Since macOS is also affected (macOS and iOS share a kernel and many drivers), we can use the symbolicated IOGPUFamily kext from the macOS KDK for our analysis.

Running Diaphora on the latest vulnerable kext and the patched version yields 85 changed functions in the “Interesting matches” tab. Since we don’t know which function contains the vulnerable code, we have to look through each match and analyse the differences.

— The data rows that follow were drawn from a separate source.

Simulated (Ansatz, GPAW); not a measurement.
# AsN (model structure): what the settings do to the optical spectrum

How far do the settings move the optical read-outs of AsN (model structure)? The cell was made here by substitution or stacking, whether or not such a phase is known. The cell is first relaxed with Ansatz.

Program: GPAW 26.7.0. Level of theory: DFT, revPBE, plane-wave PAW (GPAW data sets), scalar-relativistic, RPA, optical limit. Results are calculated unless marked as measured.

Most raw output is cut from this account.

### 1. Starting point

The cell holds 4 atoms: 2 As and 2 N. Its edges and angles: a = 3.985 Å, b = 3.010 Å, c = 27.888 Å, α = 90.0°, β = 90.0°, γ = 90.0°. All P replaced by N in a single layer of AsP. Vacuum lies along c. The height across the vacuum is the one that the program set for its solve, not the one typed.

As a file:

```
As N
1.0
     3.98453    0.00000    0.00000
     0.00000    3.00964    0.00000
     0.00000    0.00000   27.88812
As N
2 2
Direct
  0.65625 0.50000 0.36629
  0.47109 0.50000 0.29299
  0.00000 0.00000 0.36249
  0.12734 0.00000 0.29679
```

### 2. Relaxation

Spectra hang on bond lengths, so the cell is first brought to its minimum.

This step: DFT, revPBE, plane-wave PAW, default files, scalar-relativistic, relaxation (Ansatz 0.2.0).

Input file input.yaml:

One of these functions is IOGPUResource::newResourceGroup, and looking at the pseudocode view of the diff shows the following:

Before the patch:

if ( userHashSize )
    localHashSz = userHashSize; // fully user controlled
else
    localHashSz = 0x40;

a4.i32[0] = (int)localHashSz;
v5 = (uint8x8_t)vcnt_s8(a4);
v5.i16[0] = vaddlv_u8(v5);

if ( v5.i32[0] == 1 )
{
    AGXResourceTexture = IOGPU->createResource(this, a2, 3);
    if ( AGXResourceTexture )
    {
        AGXResourceTexture->lock = IOLockAlloc();
        groupMemory = IOGPUGroupMemory::groupMemory(this, localHashSz);
        AGXResourceTexture->groupMem = groupMemory;
        if ( !groupMemory )
            goto nomem;

        mallocedBuf = IOMallocTypeImpl();
        *(_OWORD *)mallocedBuf = 0u;
        *(_OWORD *)(mallocedBuf + 16) = 0u;
        *(uint64_t *)(mallocedBuf + 32) = 0LL;
        *(uint64_t *)(mallocedBuf + 40) = 0LL;
        *(uint64_t *)(mallocedBuf + 48) = 0LL;
        *(uint64_t *)(mallocedBuf + 56) = 0LL;
        AGXResourceTexture->m_mallocedBuf = mallocedBuf;

        if ( IOGPUCountedMap<unsigned long long,IOGPUResource *,IOGPUResourceCountedMapBucket,IOGPUIOLibAllocatorPolicy>::init(
              mallocedBuf,
              (unsigned int)localHashSz,
              0x100000u) )
        {
            LODWORD(AGXResource_obj->resType) |= 0x200u;
            ...
        }
        else
        {
nomem:
            ((void (__fastcall *)(AGXResource *))AGXResource_obj->vtab->release_0)(AGXResource_obj);
            return 0LL;
        }

And the patched version:

if ( (unsigned int)userHashSize > 0x3F )
{
    if ( ((unsigned int)userHashSize ^ ((uint32_t)userHashSize - 1)) <= (int)userHashSize - 1 )
    {
        _os_log_internal(
          &dword_0,
          (os_log_t)&_os_log_default,
          OS_LOG_TYPE_FAULT,
          "%s: newResourceGroup bad initial capacity: %d\n",
          "static OSPtr<IOGPUResource> IOGPUResource::newResourceGroup(IOGPU *, IOGPUDevice *, uint32_t)",
          userHashSize);
        return 0LL;
    }
    else
    {  
        AGXResourceTexture = IOGPU->createResource(this, a2, 3);
        if ( AGXResourceTexture )
        {
            AGXResourceTexture->lock = IOLockAlloc();
            groupMemory = IOGPUGroupMemory::groupMemory(this, userHashSize);
            AGXResourceTexture->groupMem = groupMemory;
            if ( !groupMemory )
                goto nomem;

            mallocedBuf = IOMallocTypeImpl();
            *(_OWORD *)mallocedBuf = 0u;
            *(_OWORD *)(mallocedBuf + 16) = 0u;
            *(uint32_t *)(mallocedBuf + 32) = 0;
            *(uint64_t *)(mallocedBuf + 40) = 0LL;
            *(uint32_t *)(mallocedBuf + 36) = 0;
            *(uint64_t *)(mallocedBuf + 48) = 0LL;
            *(uint64_t *)(mallocedBuf + 56) = 0LL;
            AGXResourceTexture->m_mallocedBuf = mallocedBuf;

            if ( IOGPUCountedMap<unsigned long long,IOGPUResource *,IOGPUResourceCountedMapBucket,IOGPUIOLibAllocatorPolicy>::init(
                   mallocedBuf,
                   (unsigned int)userHashSize,
                   0x100000u) )
            {
                LODWORD(AGXResource_obj->resType) |= 0x200u;
                ...
            }
            else
            {
nomem:  
                ((void (__fastcall *)(AGXResource *))AGXResource_obj->vtab->release_0)(AGXResource_obj);
                return 0LL;
            }

At the start of the function, you can see additional checks were added to validate the user-provided userHashSize value. Note that this is the first time in the call path that this value is validated.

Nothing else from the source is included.